Fran Hawthorne and I have worked together off-and-on for many years in the business media. Along with being a successful freelancer, whose work has appeared in The New York Times, Newsday and Crain’s New York, she is also the author of five books, the latest of which is Ethical Chic, excerpted here. The others are Inside the FDA, Pension Dumping, The Overloaded Liberal, and The Merck Druggernaut.
I asked her how she juggles thriving freelance and book writing careers.
How do you carve out the time in a busy freelancing schedule for the books?
With my first book, I decided, I’m just going to devote myself solely to the book … for six months. There’s no other way I can do this. I was in book hibernation. That was great. It does not hurt your status at all with assigning editors.
I mostly did [what I said]. I did get tempted. I still was subscribing to email news feeds. I’d see something that would make a good story. I did on a couple of occasions break my vow. (You can’t resist The New York Times, for instance.)
The idea was to get the bulk of the reporting [for the book] done. It’s where you were least in control of your time. Once that was mostly done, then I felt I could start reporting other things while writing.
The hard part, interestingly, was going back to freelancing articles: For my first freelance article after I finished the book, I approached the research like it was a book. I was still in book mode. I didn’t know how to ratchet back.
How did you make time to do the proposals?
For the first book I was working full-time at Crain’s New York Business. A lot of that [proposal] you could do evenings. You can build on your own reporting that you’ve done for other publications. The proposal will never ever be published.
Ideally, I would have much preferred to take a book leave or work part-time. The publication’s policy was that it did not grant book leave. My editor told me “Your job is too important.” So I had to make the decision to go.
What gave you the confidence to make that decision?
It wasn’t confidence so much as desire. I had been in the grind of daily 9-to-5 jobs for years. [I] knew every September was the real estate section. I just can’t go through life doing the September real estate section every year. I could not turn down this chance.

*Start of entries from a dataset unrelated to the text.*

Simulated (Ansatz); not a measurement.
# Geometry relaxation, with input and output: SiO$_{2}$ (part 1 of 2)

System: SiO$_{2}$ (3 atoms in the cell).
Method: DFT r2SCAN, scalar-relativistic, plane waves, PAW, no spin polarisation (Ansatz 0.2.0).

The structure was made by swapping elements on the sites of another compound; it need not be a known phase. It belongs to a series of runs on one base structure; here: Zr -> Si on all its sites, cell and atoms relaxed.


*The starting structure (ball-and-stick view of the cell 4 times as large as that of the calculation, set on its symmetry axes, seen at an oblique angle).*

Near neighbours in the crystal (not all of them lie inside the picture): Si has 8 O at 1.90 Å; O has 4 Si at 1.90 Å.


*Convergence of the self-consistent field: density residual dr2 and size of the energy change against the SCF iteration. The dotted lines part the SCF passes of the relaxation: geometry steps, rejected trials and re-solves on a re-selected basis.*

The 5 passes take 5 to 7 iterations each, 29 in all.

I did have some savings. I had a few other things. I had already been asked by a friend at The New York Times to freelance. I knew I would have an outlet to freelance at Crain’s. I had three outlets lined up for freelancing.
[For others considering writing a book], I would say try to line up a freelancing arrangement with your current employer.
Practically speaking, how did you manage the income flow?
I’ve always been very frugal. I don’t buy clothing. As soon as my six months were up, I went and tried to line up freelance work.
For my three books after the first one, I took a different stance. I have really been combining freelance and book, so there is no hard stop.
When you’re working on a book, do you set aside hours during the day?
I do always know in my heart that the book is the most important thing I’m doing. Maybe I sound unrealistic to somebody who hasn’t done it. But we all juggle.
If you’re a freelancer already, you have the skill to do this juggling.
You can think about it that way, too.
How did you find your agent?
I’ve had two agents. I found the first one the good old-fashioned way by going through, I think it was, Jeff Herman’s Guide to Literary Agents. You’ve probably all heard this advice. I looked at the books in the field, looked at the acknowledgements and made a list of names. A few people were interested and I met and talked with them.
What percentage of the income comes from your books versus your freelancing?
Maybe 2/3rds of my income is freelance. Of course the advance is spread over a couple of years. But the books lead directly to other income.
Your advance is spread over a couple years. For instance, with Inside the FDA: The editor from Self magazine [who had been searching the internet] called me up and asked me to write an article about diet drugs.
Why do you write the books?
The thrill, the challenge. To me at least, there is nothing, no freelance article that can compare to having a book in the Library of Congress, and an ISBN number. All the magazine newsprint in the world doesn’t compare to that. It’s just such a different kind of writing and reporting.
Anything else you think people should know about if they are pondering making this jump?
The amount of work that goes in also cannot compare: Literally, several hundred interviews, sources to collect, organizing this mass of notes you’ve taken, writing 75,000 words or however long your book is. It’s not simply multiplying. They all have to combine and cohere into one manuscript. It’s incredible, exhausting work.